It takes into account several key financial factors:
- Loan Amount: This is the estimated amount you plan to borrow for your mortgage.
- Down Payment: The amount of money you’re putting towards the purchase of the home upfront.
- Annual Interest Rate: The current interest rate you expect to pay on your mortgage.
- Amortization Period: The total length of time you plan to take to repay your mortgage.
- Monthly Expenses: Your estimated monthly costs for things like property taxes, utilities, condo fees, etc.

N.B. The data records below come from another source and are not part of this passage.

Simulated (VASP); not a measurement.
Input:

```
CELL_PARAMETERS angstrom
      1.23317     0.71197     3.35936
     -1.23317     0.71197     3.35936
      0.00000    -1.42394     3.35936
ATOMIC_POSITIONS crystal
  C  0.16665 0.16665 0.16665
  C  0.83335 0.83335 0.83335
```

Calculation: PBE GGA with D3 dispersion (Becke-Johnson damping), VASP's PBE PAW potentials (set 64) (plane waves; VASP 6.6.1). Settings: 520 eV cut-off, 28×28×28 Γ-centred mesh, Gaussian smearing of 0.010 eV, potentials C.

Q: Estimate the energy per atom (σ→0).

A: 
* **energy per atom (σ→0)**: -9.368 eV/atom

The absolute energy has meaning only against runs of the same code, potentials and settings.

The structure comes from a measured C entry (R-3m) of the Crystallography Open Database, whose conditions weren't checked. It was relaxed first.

- Monthly Debts: Your current monthly debt payments, such as car loans, credit card payments, or student loans.
How Does It Work?
Once you input these details, the calculator crunches the numbers to provide you with an estimated maximum loan amount you may qualify for. This is based on the information you provided and takes into account factors like your debt-to-income ratios (GDS and TDS), which are important for lenders to assess your ability to manage a mortgage.
Limitations
Keep in mind that this calculator only provides an estimate. Your actual borrowing capacity may differ based on your credit history, employment situation, and other factors. It’s always best to consult with a mortgage professional for personalized advice.
The Bottom Line
The Canadian mortgage stress test remains a pivotal factor in the housing market for 2024 and beyond. While recent changes like the removal of the minimum qualifying rate and the upcoming exemption for high-ratio borrowers at renewal may offer some flexibility, the core principle of ensuring borrower resilience in the face of rising interest rates remains firmly in place. As the debate around the stress test’s impact on affordability and accessibility continues, prospective homebuyers and sellers must stay informed and adapt their strategies accordingly. Leveraging tools like the Pegasus Mortgage Lending Affordability Calculator can provide valuable insights into potential borrowing power and budgeting for a mortgage. Whether you’re a first-time buyer navigating the stress test hurdles or a seasoned seller adjusting to a market influenced by tighter lending conditions, understanding the intricacies of the stress test and seeking expert guidance will be key to making sound financial decisions in the Canadian housing market of 2024.